From: Jeff King <peff@peff.net>
To: git@vger.kernel.org
Cc: "Junio C Hamano" <gitster@pobox.com>,
"Jakub Narebski" <jnareb@gmail.com>, "Ted Ts'o" <tytso@mit.edu>,
"Jonathan Nieder" <jrnieder@gmail.com>,
"Ævar Arnfjörð Bjarmason" <avarab@gmail.com>,
"Clemens Buchacher" <drizzd@aon.at>,
"Shawn O. Pearce" <spearce@spearce.org>
Subject: [RFC/PATCHv2 1/6] decorate: allow storing values instead of pointers
Date: Wed, 13 Jul 2011 02:57:00 -0400 [thread overview]
Message-ID: <20110713065700.GA18566@sigill.intra.peff.net> (raw)

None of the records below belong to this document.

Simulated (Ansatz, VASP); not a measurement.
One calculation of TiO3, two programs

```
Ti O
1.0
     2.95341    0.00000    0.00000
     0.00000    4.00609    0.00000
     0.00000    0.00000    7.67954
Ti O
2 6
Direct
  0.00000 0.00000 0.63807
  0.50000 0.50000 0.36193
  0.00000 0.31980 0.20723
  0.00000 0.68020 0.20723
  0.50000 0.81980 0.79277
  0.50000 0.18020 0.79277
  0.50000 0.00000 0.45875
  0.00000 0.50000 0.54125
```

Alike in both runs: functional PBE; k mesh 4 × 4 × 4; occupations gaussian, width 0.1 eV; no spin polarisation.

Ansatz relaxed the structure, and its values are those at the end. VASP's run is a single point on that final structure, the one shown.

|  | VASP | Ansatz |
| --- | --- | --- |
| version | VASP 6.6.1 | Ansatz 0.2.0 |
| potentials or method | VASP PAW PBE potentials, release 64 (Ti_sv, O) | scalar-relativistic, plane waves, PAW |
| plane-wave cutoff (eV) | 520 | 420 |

In-Reply-To: <20110713064709.GA18499@sigill.intra.peff.net>
The decorate API provides a mapping of objects to arbitrary
values. Until now, it did this by allowing you to store a
void pointer, which could point to other storage. This has
two problems:
1. It's inefficient. To store even a small value, you have
to allocate persistent storage. So we end up storing
both the value and a pointer to it.
2. It's a pain to use. To avoid heap overhead for small
values, you have to either use a custom allocater, or
you have to shoe-horn the value into the void pointer
(if it's small enough to fit).
This patch lets you store fixed-size values directly in the
hash table without allocating them elsewhere. This is a
definite win for any value smaller than or equal to a
pointer. It's probably a win for slightly larger values, but
may eventually be slower for storing large structs (because
the values are copied when the hash grows).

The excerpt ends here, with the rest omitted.